Santa Fe, N.M. — Donizetti’s La fille du regiment or The Daughter of the Regiment, offers some welcome comic relief to the Santa Fe Opera season. It is a delightful confection that Donizetti wrote, his only opéra comique, while in Paris supervising the French production of his best-known opera Lucia di Lammermoor. Although the premiere performance was not much of a success, the opera has found a permanent place in the repertoire.
The soprano role is a plum for a soprano with comic capabilities and coloratura chops, but the opera is best known for the first act tenor aria (really an ensemble), “Ah! mes amis, quel jour de fête!” It is a tenor’s tour de force, with its showy display of nine high C’s. In a 1972 performance at the Metropolitan Opera, those nine notes catapulted a young Luciano Pavarotti to international fame and the aria remains a tenor’s ticket to the big time.
Director Ned Canty puts the Santa Fe production in the place and time indicated in the score (imagine that), and he highlights the comic aspects of plot with a large helping of shtick. In this, he depends on Chaplinesque physical comedy, sometimes exaggerated, but without ever quite crossing the line into burlesque. In addition, his clever English version of the French dialog updates the jokes and, since it is delivered in English, gives it immediacy with the audience. (So often clever lines delivered in a foreign language get laughs when the supertitles appear, which it not necessarily when the punch line is spoken.)
Fortunately for Canty (and us), Santa Fe assembled a cast of performers who are equally gifted vocally and comically. Greatly assisted by conductor Speranza Scappucci’s brisk tempi and energetic approach, the opera amuses and sparkles from the first notes.
The plot is typical of comic operas at the time with exaggerated characterizations and suddenly revealed identities that upset the best laid plans. Decades later, Gilbert and Sullivan raided such operas for their even less probable versions of such plot lines.
In short: Found as a baby in the heat of battle by Sergeant Sulpice of the 21st Regiment of the French army, Marie is adopted by every member of the regiment. Raised with only male parentage, she is a masculine acting tomboy able to fight with the best of them. One day, while exploring the surrounds, she falls from a hillside and is caught by Tonio, a local Tyrolean (one of the Austrian states). They immediately fall in love, which creates problems with her “fathers” who expect her to marry one of them.
To complicate matters, the Marquise of Berkenfeld finds the French army blocking her progress back to her home in Austria and is stranded. Sulpice agrees to escort her home safely but their conversation revels that Marie is the long lost heir to her titles and lands. This changes everything. As Marie reluctantly departs for her new life as a “lady,” Tonio arrives informing her that he enlisted in the regiment so that he could qualify as a husband. Of course, now it is that generous act that will separate them.

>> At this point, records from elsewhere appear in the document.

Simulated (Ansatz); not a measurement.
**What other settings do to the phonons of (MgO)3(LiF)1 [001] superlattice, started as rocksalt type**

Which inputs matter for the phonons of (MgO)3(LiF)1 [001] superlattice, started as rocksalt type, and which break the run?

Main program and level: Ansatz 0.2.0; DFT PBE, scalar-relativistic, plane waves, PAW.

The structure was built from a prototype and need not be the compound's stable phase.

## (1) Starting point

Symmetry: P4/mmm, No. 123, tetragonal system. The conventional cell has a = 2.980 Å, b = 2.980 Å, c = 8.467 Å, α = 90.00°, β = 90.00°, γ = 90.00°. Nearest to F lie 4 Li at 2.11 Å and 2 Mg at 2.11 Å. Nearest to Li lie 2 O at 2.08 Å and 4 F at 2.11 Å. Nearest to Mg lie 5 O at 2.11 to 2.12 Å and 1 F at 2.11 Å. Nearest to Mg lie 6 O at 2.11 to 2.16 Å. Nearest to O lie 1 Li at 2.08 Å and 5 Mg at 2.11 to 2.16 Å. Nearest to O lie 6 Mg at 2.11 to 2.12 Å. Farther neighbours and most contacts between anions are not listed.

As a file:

The main humor in the second act comes from Marie’s hopeless efforts at being refined and the frustration of the Marquise at the lack of success of her efforts to prepare her for an important event. The Marquise has arranged a marriage with prince, so that Marie will be financially secure, and the exalted Duchess of Krakenthrop herself will represent the absent prince for the signing of the marriage certificate. Tonio and the regiment arrive just in time to save her. His fervent plea for her hand softens the Marquise, who has her eye of Sulpice, and she relents. All ends happily for everyone, except for the Duchess who storms out in a fury.
As Tonio, Alek Shrader brings a gleaming tenor voice and impeccable comic timing to the role. He nails all nine high C’s without much effort, but it is his mastery of physical comedy that sticks in the memory. Shrader channels Chaplin and gives Tonio a clumsiness that makes even simple things, like putting on his hat, a challenge.
Kevin Burdette is equally funny with his wildly exaggerated take on Sulpice. Taking advantage of Burdette abilities, Canty gives him lots to do, including a hysterical pantomime in the beginning of the second act. He is terrific in this role: in his singing, the delivery of his spoken lines and in letting loose his inner clown.
Anna Christy certainly has the vocal fireworks needed to carry off this highflying role. She is not the usual chirpy coloratura soprano that you expect. Instead, she has a voice with touch of a lyric soprano’s sound, which serves her well in the more serious parts, such as her touching arias in both acts. She is tomboyish but doesn’t exaggerate.
Phyllis Pancella appears to be playing two different Marquise s. In the first act, she is the more traditional buffoonish character you would expect as she hangs comically out of her carriage. However, in the second act, we see an elegant woman who is torn and devastated by her situation.
Mezzo-soprano Judith Christin doesn’t have a note to sing as the overstuffed Baroness of Krakenthorp but she steals the scene from the moment of her grand entrance to the swoop of her exit. Looking like a monument of herself, she barks out her lines with an imperious air and a voice that descends into basso profundo territory. She delivers a masterful performance.
The set offers a stark a contrast to the two halves of Marie’s life. In the first act, it is a pile of precariously balanced furniture, and whatever else that could be found, haphazardly thrown together to act as a barricade against the invaders. Pure chaos. The second act is the Berkenfeld mansion: cool, ridged, and as formal as the bereft Marquise.
This opera is pure comedy and doesn’t explore any of the profundities life. True, the Marquise learns, almost too late, that it is better to own up to your mistakes than to try to hide them, and steadfast true love does triumph in the end. But, this production takes the opera at face value and delivers a lighthearted comedy.
The production gives a few belly laughs and keeps the audience smiling throughout. Add to that some wonderful singing and you have a delightful evening of opera.